Using SQL potential

How to use the database SQL to its full potential. The idea is to reduce procedural coding and thereby improve performance, reduce defects.

I like to use the database to its full potential. For example, suppose someone has a list of vouchers and needs to find the vouchers that were paid later than the due date. One way to do this might be to read the vouchers one by one from the database, compare the due date with the payment date and determine the results. The other, recommended method will be to add the required criteria to the query itself so that only the exact result is obtained. With the second method, only 5% or 10% of the vouchers will need to be transferred from the database to the application while in the first method, all vouchers will need to be transferred.

In other words, the exact business requirements should determine the query. While you are at it, you should also keep in mind the indexes. Queries should always be written to minimise Disk I/O and transfers between the DB and the Application (server).

The database itself is quite powerful (esp Oracle) and I feel that its potential is always under-utilised. Let me show through an example.
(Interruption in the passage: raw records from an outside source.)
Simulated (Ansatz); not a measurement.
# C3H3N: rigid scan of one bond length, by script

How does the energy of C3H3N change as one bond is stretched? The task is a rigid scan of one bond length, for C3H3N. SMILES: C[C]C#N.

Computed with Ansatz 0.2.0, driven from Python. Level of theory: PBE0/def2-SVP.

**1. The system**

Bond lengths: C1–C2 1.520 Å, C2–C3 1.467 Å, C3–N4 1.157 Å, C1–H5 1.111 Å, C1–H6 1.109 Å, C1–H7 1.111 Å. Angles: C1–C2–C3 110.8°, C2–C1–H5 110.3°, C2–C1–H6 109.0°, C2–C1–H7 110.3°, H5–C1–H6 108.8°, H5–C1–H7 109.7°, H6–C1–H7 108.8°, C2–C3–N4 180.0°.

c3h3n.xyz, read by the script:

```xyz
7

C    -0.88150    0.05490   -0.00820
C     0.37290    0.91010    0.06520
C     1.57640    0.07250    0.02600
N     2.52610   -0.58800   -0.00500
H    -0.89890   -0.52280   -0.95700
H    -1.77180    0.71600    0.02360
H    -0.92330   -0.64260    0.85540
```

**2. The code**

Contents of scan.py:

I once had a requirement that there is a table having first, middle and last names of employees and the email ID. Something like this, ignoring the datatypes – assume all are VARCHAR2:

create table userlist(fname,mname,lname,emailid);

Each employee has middle name blank. Its possible that multiple employees have identical fname, lname with each other. For example, there can be two people having name ‘Hardeep Singh’. In this case, if the emailid of the two employees is same that means they are the same person having multiple rows, else they are different persons having the same name.

For example:

  1. Hardeep Singh alpha@gmail.com
  2. Hardeep Singh beta@gmail.com
  3. Hardeep Singh beta@gmail.com
  4. Satinder Singh gamma@gmail.com
  5. Satinder Singh gamma@gmail.com
  6. Gorakh Nath gn@gmail.com

In this case, 2 & 3 are the same person and 4 & 5 are also the same person. 1 & 2 are two different people.

Now the requirement is that we have to modify the middle name by adding a number such that every different person has a unique name. In the example above, the names should be:

  1. Hardeep Singh '1' alpha@gmail.com
  2. Hardeep Singh ‘ ′ beta@gmail.com
  3. Hardeep Singh ‘ ′ beta@gmail.com
  4. Satinder Singh ‘ ′ gamma@gmail.com
  5. Satinder Singh ‘ ′ gamma@gmail.com
  6. Gorakh Nath ‘ ′ gn@gmail.com

Now we know that ‘1’ is different from ‘2’ and ‘3’ because he has a different middle name.

The middle name to be added is given at the end of the name, in quotes. Gorakh Nath does not get any middle name since his name is unique. Any Tom, Dick or Harry would do this requirement in the following way: Read all the details one by one, look for people having the same name, then check the emailID then issue an UPDATE like this:

UPDATE userlist SET mname='1' where emailID='alpha@gmail.com';

Such UPDATES would need to be issued one for each person. However, this can be done through just a single UPDATE statement, without reading the list of employees at all. Here is the query:

update userlist a
set mname=(select x from (select rownum x,emailid,fname,
                                 lname
                          from userlist xa
                          where exists
                          (select 1
                           from userlist xb
                           where xa.lname=xb.lname and
                           xa.mname=xb.mname and
                           xa.fname=xb.fname and
                           xa.emailid<>xb.emailid))
                          ord
           where ord.emailid=a.emailid and
                 ord.fname=a.fname and
                 ord.lname=a.lname)
where exists(select 1
             from userlist b
             where a.lname=b.lname and
                   a.mname=b.mname and
                   a.fname=b.fname and
                   a.emailid<>b.emailid);
  
                
I guess an explanation is owed as to how it works. To my knowledge this query would work only in Oracle – but there would be ways to make it work in other Databases as well.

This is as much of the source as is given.